Who We Are
France Trépanier
Director
France Trépanier is a visual artist, curator and researcher of Kanien’kéha:ka and French ancestry. Her artistic and curatorial work has been presented in many venues in Canada, the US and Europe. France was the Aboriginal Curator at Open Space Arts Society in Victoria BC, where she is co-curated, with Michelle Jacques and Doug Jarvis, the exhibition Deconstructing Comfort. She also curated the Awakening Memory Project with artists Sonny Assu, lessLIE and Marianne Nicolson. France was the co-recipient of the 2012 Inaugural Audain Aboriginal Curatorial Fellowship by the Art Gallery of Greater Victoria. She co-authored with Chris Creighton-Kelly Understanding Aboriginal Art in Canada Today: a Knowledge and Literature Review for the Canada Council for the Arts. Her essays and articles have been published in numerous journals and magazines. France is co-chair of the Indigenous Program Council at the Banff Centre. She worked at the Canada Council for the Arts before becoming a Senior Arts Policy Advisor for the Department of Canadian Heritage. She held a diplomatic post as First Secretary, Cultural Affairs at the Canadian Embassy in Paris. She directed the Centre for New Media at the Canadian Cultural Centre in Paris. France was also the co-founder and Director of the artist-run center Axe Néo-7 in Gatineau, Quebec.
Chris Creighton-Kelly
Director
“I am grateful to many artists - mostly women - who came before me, insisting that Indigenous artists and artists of colour be recognized with proper resources to create artworks. I am grateful for IBPoC artists - many of them millennials - who today continue this historical endeavour, often working in intersectional ways. They inspire me.”
Chris Creighton-Kelly is an interdisciplinary artist, writer and cultural critic born in the UK with South Asian/British roots. His performative, usually ephemeral, artworks have been presented across Canada, in India, Europe and USA. He has received grants and awards in five countries. Chris has been persistently interested in questions of absence in art-making. Whose epistemology is unquestioned? Who has power? Who does not? Why not?

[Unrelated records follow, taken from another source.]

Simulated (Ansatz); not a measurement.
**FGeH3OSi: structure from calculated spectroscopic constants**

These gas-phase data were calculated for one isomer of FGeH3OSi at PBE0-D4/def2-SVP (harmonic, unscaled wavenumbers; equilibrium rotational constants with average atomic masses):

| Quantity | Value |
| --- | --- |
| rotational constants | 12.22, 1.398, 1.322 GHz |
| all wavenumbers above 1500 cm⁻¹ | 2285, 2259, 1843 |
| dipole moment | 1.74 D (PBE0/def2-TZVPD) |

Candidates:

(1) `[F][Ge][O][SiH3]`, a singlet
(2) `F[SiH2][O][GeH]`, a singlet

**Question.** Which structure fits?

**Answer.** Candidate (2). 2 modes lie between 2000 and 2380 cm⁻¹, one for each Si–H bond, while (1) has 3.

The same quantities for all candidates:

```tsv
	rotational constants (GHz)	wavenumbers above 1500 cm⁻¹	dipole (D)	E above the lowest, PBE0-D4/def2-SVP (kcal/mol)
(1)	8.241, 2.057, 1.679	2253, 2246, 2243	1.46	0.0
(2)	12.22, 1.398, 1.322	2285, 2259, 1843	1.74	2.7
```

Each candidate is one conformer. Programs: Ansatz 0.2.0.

For over 30 years, he has worked as an arts consultant for artists; arts organizations and institutions; government agencies in Canada and internationally. In 1989-91, Chris was a consultant to the Canada Council on issues of cultural/racial equity. His work launched the formation of two critical offices – the Aboriginal Arts Office and the Equity Office that have subsequently led the way in transforming the Council from a mostly European arts agency to one in which multiple art traditions and practices are funded. In 1991-92, he worked at the Banff Centre designing and directing a 20 artists’ residency, Race and the Body Politic which indirectly influenced the establishment of the Aboriginal Arts program.
In 2011, he co-authored, along with France Trépanier, Understanding Aboriginal Art in Canada Today. In 2012, they were co-recipients of the inaugural Audain Aboriginal Curatorial Fellowship awarded by Art Gallery of Greater Victoria.
Chris appreciates his audiences a lot.
Breanna Fabbro
Programs Manager
Breanna Fabbro has been living as an uninvited guest on Lekwungen Territory for the past 5 years and is so incredibly grateful for all of the learning, creating, and friendships that continue to unfold here. She graduated from UVic in 2016 with a MFA in painting and soon after began work at Open Space as a Program Coordinator, thanks to an Early Career Development grant from the BCAC. At Open Space she curated Forestrial Brain and was Assistant Curator to co-curators France Trépanier, Michelle Jacques, and Doug Jarvis for Deconstructing Comfort. Since 2017 she has been working with Primary Colours/Couleurs primaires as a Programs Coordinator and is grateful for the mentorship from France Trépanier and Chris Creighton-Kelly. She is of Italian, English, and Czech ancestry.
Isanielle Enright
Translator
Isanielle Enright has been working for two years in the field of translation for Contemporary Aboriginal Arts. She has written several online translations for Primary Colors/Couleurs primaires, as well as the official translation of Toronto', a piece by Huron-Wendat artist Guy Sioui Durand.
She will receive her bachelor's degree in translation from Concordia University's Institute of Cooperative Education in the Summer of 2019. This junior translator already has strong skills thanks to the several months that she spent as an intern at Lionbridge. She also completed a translation internship at EY (formerly Ernst & Young), as well as a translation and interpretation internship with the Aboriginal Curatorial Collective of Canada.
Lexie Fontaine
Video Producer
Lexie Fontaine is a two-spirit Anishinaabe film director and visual artist. To this date she has directed three short films, alongside various art pieces varying from drawings, documentaries and short stories. Her dedication to hard work, organization and polish earned her the “A” honour roll in high school and a spot on the Dean’s list for both her first and second year in Capilano University’s IIDF program. Currently she lives with her mother in Surrey British Columbia as she continues to collaborate with Primary Colours / Couleurs primaries and work towards her film degree in the Motion Picture Arts program at Capilano University.